American Axle and Manufacturing Inc. (AXL) posted a profit of $41.2 million or 55 cents per share (excluding special charges and restructuring costs of $36.5 million or 49 cents) in the second quarter of 2012, a 16% decline (in absolute terms) from $49.2 million or 65 cents per share in the same quarter of 2011. However, the company’s profits exceeded the Zacks Consensus Estimate by 4 cents per share.
Sales in the quarter grew 8% to $739.8 million, overriding the Zacks Consensus Estimate of $713 million. The company’s content-per-vehicle (dollar value of its product sales supporting its customers’ North American light truck and SUV programs) was $1,439 versus $1,504 in the second quarter of 2011.
The fall in content-per-vehicle was driven by a reduction in deferred revenue recognition related to an agreement between American Axle and General Motors Company (GM) in 2008 and lower penetration of four-wheel drive in North American light truck and SUV programs.
Cost of goods sold rose 18% to $654.0 million from $555.7 million a year ago. As a result, gross profit went down 34% to $85.8 million (12% of sales) from $130.5 million (19%) in the second quarter of 2011.
Selling, general and administrative spending was almost flat at $55.5 million or 7.5% of sales compared with $58.8 million or 9% of sales in the second quarter of 2011. Research and development spending rose 5% to $28.8 million from $27.3 million in the comparable quarter of 2011.
Operating income fell 58% to $30.3 million from $71.7 million in the second quarter of 2011 due to higher costs. This translated into a lower operating margin of 4.1% versus 10.4% in the prior year.

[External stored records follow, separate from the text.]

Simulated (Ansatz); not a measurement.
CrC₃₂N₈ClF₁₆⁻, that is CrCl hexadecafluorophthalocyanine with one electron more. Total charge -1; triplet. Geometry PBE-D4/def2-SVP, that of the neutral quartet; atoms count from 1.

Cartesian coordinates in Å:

The company progressed well in diversifying its customer base during the quarter. The company has a high exposure to customers, including GM and Chrysler. This is reflected in its non-GM sales that increased 8.5% to $198.2 million (27% of sales) in the quarter from $182.7 million (27%) in the second quarter of 2011.
Adjusted earnings before interest expense, income taxes and depreciation and amortization fell 4% to $103.3 million (14% of sales) compared with $107.5 million (15.7%) a year ago.
American Axle had cash and cash equivalents of $85.2 million as of June 30, 2012, down from $169.2 million as of December 31, 2011. Long-term debt was flat at $1.17 billion as of June 30, 2012 compared with $1.18 billion as of December 31, 2011.
In the first half of 2012, American Axle’s operating net cash flow deteriorated to $24.6 million from $116.5 million in the same period of 2011 due to a fall in net income. Meanwhile, capital expenditures (net) increased to $91.7 million from $63.8 million in the first half of 2011. This led to a free cash flow use of $67.1 million in the first half of the year compared with an inflow of $52.7 million in the same period of 2011.
American Axle is a leading supplier of driveline systems, modules and components for the light vehicle market. The company makes axles, driveshafts and chassis components for light trucks, sport utility vehicles and passenger cars.
The company’s continued leadership in the development of advanced driveline technology has helped it to grow new business backlog to $1.2 billion in future annual sales for programs launching from 2012 through 2014.
However, due to higher customer concentration, the company retains a Zacks #3 Rank on its shares, which translates to a “Hold” rating for the short-term (1-3 months) and we have reiterated our recommendation of “Neutral” for the long-term (more than 6 months).